FIG. 5 depicts a flow diagram of an example process for length constrained machine translation according to aspects of the disclosure.

FIG. 6 depicts a block diagram of an example length constrained machine translation system where the unconstrained and constrained machine learning models can be unified according to aspects of the disclosure.

DETAILED DESCRIPTION

Generally disclosed herein are implementations for controlling machine translation length based on length tokens. The length tokens are added in the machine translation source text and target text during training such that a machine learning model can learn the length of each token. The source text can correspond to text to be translated. In the source text, a length token is inserted at the beginning of the text to indicate the required length constraint. The target text can correspond to a translation of the source text. In the target text, one or more length tokens are inserted within the translated text to indicate the remainder of the length constraint. Controlling machine translation length can be implemented in headlines and/or description in advertisements, user interface messages on mobile or other computing devices, or dubbing translations.

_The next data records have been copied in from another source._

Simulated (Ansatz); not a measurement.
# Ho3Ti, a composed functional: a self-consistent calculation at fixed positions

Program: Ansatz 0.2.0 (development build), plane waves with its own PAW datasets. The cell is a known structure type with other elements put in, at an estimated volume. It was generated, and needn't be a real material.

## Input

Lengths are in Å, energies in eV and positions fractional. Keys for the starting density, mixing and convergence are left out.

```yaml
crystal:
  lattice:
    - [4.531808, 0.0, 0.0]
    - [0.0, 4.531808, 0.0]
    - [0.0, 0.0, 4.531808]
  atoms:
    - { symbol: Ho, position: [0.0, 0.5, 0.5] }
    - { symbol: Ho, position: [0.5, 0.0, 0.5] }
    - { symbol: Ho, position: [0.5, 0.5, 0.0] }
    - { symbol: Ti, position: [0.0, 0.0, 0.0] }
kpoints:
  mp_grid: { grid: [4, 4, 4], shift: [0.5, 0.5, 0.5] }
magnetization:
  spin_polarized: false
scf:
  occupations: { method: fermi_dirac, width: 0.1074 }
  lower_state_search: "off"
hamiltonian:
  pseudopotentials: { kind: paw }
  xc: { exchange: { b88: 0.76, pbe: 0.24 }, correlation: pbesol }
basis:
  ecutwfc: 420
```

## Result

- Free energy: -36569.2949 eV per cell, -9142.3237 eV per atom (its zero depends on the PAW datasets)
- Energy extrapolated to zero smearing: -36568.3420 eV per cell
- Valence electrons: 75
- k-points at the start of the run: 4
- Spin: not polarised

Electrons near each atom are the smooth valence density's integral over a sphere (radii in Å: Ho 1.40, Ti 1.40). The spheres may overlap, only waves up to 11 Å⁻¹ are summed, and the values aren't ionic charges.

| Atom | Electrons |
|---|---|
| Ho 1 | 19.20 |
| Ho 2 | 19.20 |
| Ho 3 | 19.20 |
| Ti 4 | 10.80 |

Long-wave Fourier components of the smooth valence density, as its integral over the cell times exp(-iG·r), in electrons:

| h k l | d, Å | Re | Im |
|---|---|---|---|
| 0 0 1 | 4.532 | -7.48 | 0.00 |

For training the machine learning model, training data can contain source-translation pairs as well as other metadata such as timestamp, component type, product, etc. A sentence piece model (SPM) , which can contain a mapping from tokens to identifiers, can be trained using the training data. Based on outputs from the SPM model, the source-translation pairs in the training data can be tokenized and converted to identifiers to generate tokenized training data. The machine learning model can be trained using the tokenized training data.

To control a length of the machine translation, length tokens can be inserted into the source text and target text such that the machine learning model is aware of the length information. To train the machine learning model to consider length, the training data can further contain a length constraint.

The length constraint can correspond to an actual length constraint or a pseudo length constraint. The actual length constraint can correspond to a predetermined length limit included with the training data. The pseudo length constraint can correspond to the length limit being the length of the translation text when the training data does not include an actual length constraint. The length constraint can be represented numerically and can limit the number of characters, words, or phrases, as examples.

Length tokens can be added to the source text and target text to represent the length constraint. A length token can be added at the beginning of the source text. One or more length tokens can also be added after each tokenized text element of the target text, such as after each word token, to indicate a remainder of the length constraint. For example, the remainder can be represented numerically to indicate the number of remaining characters, words, or phrases that can be generated.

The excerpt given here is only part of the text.